Overview
In this post I will descibe how to use a combination of tools to speed up hyperparameter optimisation tasks. Instructions are provided here for Ubuntu, but could reasonably be applied to any *nix system. My motivation was the long queue wait times to use my university’s supercomputer resources, so I hijacked the school’s computer lab and ran a large number of experiments in parallel using the process described here.
It can also be ran on Sun Grid Engine (SGE) with extra wrapper scripts, although I found my desktop + SGE head node ran all the models before the SGE jobs could run.
What is Hyperparameter Optimisation?
Hyperparameter Optimisation (HO) is a method choosing the optimal paramters for a machine learning task. These parameters include things like:
- Number of layers
- Learning rate
- Batch size
- Layer types
- Dropout
- Optimiser algorithm (SGD, Adam, rmsprop etc.)
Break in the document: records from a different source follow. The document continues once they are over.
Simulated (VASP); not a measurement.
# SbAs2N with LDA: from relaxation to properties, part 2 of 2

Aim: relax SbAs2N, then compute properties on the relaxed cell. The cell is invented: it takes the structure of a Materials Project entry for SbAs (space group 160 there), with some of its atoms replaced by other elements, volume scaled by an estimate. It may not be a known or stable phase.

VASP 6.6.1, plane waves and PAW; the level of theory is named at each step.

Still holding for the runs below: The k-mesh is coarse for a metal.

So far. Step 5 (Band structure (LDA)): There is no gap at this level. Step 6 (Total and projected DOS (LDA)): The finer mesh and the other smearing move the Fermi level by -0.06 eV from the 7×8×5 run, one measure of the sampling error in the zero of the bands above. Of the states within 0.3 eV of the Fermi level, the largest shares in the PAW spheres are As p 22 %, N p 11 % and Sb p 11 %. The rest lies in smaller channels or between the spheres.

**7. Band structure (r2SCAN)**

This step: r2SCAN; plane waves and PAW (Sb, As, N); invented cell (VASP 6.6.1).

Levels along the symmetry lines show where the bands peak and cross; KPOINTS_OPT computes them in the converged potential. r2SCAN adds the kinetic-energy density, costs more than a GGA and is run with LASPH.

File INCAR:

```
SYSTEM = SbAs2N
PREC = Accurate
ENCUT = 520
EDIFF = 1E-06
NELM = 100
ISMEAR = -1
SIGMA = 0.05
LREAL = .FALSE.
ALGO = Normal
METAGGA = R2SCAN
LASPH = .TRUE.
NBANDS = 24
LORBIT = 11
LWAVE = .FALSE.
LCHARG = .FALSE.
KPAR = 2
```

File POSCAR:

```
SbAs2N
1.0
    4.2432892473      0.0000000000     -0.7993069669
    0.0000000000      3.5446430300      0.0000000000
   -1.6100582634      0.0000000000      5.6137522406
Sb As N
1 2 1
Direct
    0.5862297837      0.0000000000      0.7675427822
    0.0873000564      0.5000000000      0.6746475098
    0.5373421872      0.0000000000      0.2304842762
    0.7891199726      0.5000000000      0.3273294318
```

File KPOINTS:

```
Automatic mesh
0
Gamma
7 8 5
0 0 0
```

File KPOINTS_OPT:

It may not be immediately obvious for any given problem what network configuration is best for a given task, so we can use hyperparameter optimisation decide for us by intelligently iterating through a search space of the parameters you want to optimise. Hyperopt uses Tree-Structure Parzen estimators and is quite good at rapidly deciding on an optimal set of parameters. It works by running and evaluating a model, returning a loss score and then running another model with slightly different parameters that aim to minimise the error score. The hard part for you, is devising a search space for your problem, which may be quite large. To save time, we can run these models simultaneously across any number of machines, and even have each machine run multiple models (provided it has enough cores).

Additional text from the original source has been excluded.